Which is why the latest entrant into the wave power pursuit, something called a Power Buoy from Ocean Power Technologies, is especially noteworthy—it’s the first commercial generator that will be linked up to the grid here in the U.S. of A. The New York Times reported that the project will officially launch in October, after the “federal permit for up to 10 generators came last month, enough, the company says, to power about 1,000 homes. When engineers are satisfied that everything is ready, a barge will carry the 260-ton pioneer to its anchoring spot about two and a half miles offshore near the city of Reedsport, on the central coast.”

Each Power Buoy has a tiny little computer that allows it to “tune itself” to “each incoming wave, adjusting the way the giant internal shaft rides up and down as the swell passes through. The up-and-down motion of the shaft creates the electricity, which goes to shore through a seabed cable.” Power Buoys have already been deployed in Spain, Scotland, and in test runs off the coast of New Jersey. None have yet reached commercial scale, however.

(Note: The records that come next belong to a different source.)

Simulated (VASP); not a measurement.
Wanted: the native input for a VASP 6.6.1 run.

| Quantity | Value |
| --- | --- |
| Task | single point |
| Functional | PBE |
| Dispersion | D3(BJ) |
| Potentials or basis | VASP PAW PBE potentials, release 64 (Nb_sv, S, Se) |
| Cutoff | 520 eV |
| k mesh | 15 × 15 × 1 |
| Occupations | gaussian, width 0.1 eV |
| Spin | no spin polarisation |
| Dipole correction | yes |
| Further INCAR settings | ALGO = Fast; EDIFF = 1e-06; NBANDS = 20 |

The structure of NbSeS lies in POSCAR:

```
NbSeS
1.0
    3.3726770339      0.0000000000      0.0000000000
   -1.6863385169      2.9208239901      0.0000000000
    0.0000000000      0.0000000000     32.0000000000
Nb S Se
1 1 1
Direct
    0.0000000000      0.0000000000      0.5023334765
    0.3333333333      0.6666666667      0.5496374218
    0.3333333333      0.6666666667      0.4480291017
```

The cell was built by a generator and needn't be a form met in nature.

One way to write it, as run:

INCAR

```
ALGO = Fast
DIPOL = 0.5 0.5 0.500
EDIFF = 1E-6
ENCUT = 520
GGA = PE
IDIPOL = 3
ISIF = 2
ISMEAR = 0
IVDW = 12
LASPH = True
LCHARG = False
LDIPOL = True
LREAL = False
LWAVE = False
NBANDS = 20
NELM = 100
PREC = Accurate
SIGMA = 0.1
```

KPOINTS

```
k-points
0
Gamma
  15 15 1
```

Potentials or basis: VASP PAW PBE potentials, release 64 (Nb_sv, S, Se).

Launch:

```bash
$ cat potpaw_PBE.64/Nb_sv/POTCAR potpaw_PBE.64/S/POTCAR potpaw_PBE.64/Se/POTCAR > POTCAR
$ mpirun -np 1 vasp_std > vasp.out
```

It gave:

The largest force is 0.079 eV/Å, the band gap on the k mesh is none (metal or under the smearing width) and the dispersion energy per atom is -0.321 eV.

Which means wave power dreamers everywhere will be paying attention with wide-eyed acuity. See, we’ve been inching closer to feasible wave power for years now, ever since the last decade of global climate concern ushered in a surge in interest in renewable energy technology. Given that the tech is even less mature than solar or wind or geothermal, riskier, and even more difficult to transmit, investment has been sparse in the wave power sector—but the ideas have been flowing.

Pelamis Wave Power

Here, for instance, is an alternative to OPT’s Power Buoy project—it’s Pelamis Wave Power, which kind of looks like a giant sea snake.

This brief video offers a nice explanation of how it works:

Wave Dragons

Another novel idea; more moving parts. Waves spill in, flow out through the hatch on the bottom, turning a turbine in the process. The wave dragon debuted in 2003.

The Oyster

Let’s step things up here and get a bit more ambitious. How about giant nearshore underwater robo-pumps?

Wave Rolling

Or tiny underwater fleets of flaps, swaying like seaweed on the ocean floor?

If the power buoy proves successful, we might see a surge in investment in some of these ideas; we may line our coasts with power-gathering contraptions that finally harness those wind-blown waves. Somehow, somewhere, the ocean will turn our turbines.